Reinventing
the wheel (1)

Original page created on 22/02/2017.

At the risk of disappointing you, I confess humbly: I did not invent the butter slicer nor the wheel. In this section, I pinch others’ inventions, and I bring them back to you at my sauce.

  1. A tool holder (above).
  2. A woodworker’s clamp for a workbench.
  3. For storing profiles.
  4. Architectural LED lamp.
  5. Router template.

A tool holder

There is an almost infinite variety of tool holders. To support my most commonly used tools: pliers, tweezers, scalpels, there is the classic wall rack, or, more modern, the magnetic bar (but I also have tools in non-magnetic materials). In both cases, you need… a wall to fix the object. Now, in the room which I use as a workshop, the walls near my table are all already occupied by shelves. So, these solutions are not practicable for me.

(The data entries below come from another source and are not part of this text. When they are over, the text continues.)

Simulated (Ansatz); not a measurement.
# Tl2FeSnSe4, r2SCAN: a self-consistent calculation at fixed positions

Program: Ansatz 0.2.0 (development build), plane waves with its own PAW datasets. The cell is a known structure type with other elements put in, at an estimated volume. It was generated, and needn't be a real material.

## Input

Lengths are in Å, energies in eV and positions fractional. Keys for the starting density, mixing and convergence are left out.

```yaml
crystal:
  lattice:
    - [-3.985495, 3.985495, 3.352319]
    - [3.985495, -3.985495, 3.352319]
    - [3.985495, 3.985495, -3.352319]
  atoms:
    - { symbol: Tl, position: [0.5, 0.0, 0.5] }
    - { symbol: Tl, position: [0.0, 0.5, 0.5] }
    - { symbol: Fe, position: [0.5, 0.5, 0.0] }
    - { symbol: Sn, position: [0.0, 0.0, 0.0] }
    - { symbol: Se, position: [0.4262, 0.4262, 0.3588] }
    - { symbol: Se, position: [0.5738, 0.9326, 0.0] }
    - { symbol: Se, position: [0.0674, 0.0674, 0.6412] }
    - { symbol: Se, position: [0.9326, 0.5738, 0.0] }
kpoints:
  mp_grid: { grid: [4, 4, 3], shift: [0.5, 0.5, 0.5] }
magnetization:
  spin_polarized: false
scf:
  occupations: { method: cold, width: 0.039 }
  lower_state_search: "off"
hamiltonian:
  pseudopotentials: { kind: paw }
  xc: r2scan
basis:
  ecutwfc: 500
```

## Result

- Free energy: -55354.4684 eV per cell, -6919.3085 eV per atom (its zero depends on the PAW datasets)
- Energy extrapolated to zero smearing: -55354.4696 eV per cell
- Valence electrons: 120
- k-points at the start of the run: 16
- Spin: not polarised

Spotted at Cookson-CLAL, a commercial website specializing in supplies for jewellers, this less than €10 pliers holder appeared to me very clever in its simplicity: placed on the table, it can be stored elsewhere when no longer needed. But it lacks flexibility for my needs: support too thick for tweezers, and nothing for scalpels, drill bit holders and other tools of cylindrical shape. Here is the adaptation I made of it.

Cookson pliers holder

Photo Cookson-CLAL

Composition

My tool holder consists of only three parts: a sufficiently wide base for stability, a thin vertical support, and an elongated-cylindrical-tool-holder rack, which I will call for more simplicity scalpel rack.

The dimensions and the materials are to be adapted to each particular case. I used only salvage materials. The base is made of 10 mm thick, 420 × 100 mm wide plywood. The support is in 4 mm thick, 420 × 100 mm hardboard. In use, the height is too low for some tweezers, 120 mm would have been better. The scalpel rack is also a 10 mm thick, 150 × 25 mm piece of plywood.

Building and assembly

The base gets a 5 mm deep, 4 mm wide groove by milling, to receive the support. It is also hollowed out with 8 to 10 mm diameter holes corresponding to those of the rack. It can be clever to drill the two pieces together — that’s what I told myself afterwards…

The bracket simply has its lower side chamfered to facilitate its embedding in the base. It will be glued on with vinyl wood glue.

The rack is perforated with 10 mm diameter holes approximately distant of 20 mm. It is glued to the support with wood glue at mid height. To me, no need to strengthen this gluing, but it’s always possible to put a screw or two from the back.

I think the following pictures are sufficiently explicit not to require more details.

The thing in pictures

Home made tool holder

Home made tool holder

And at last, I no longer lose five minutes looking where I was able to put these ?ϠѬ?₰ pliers!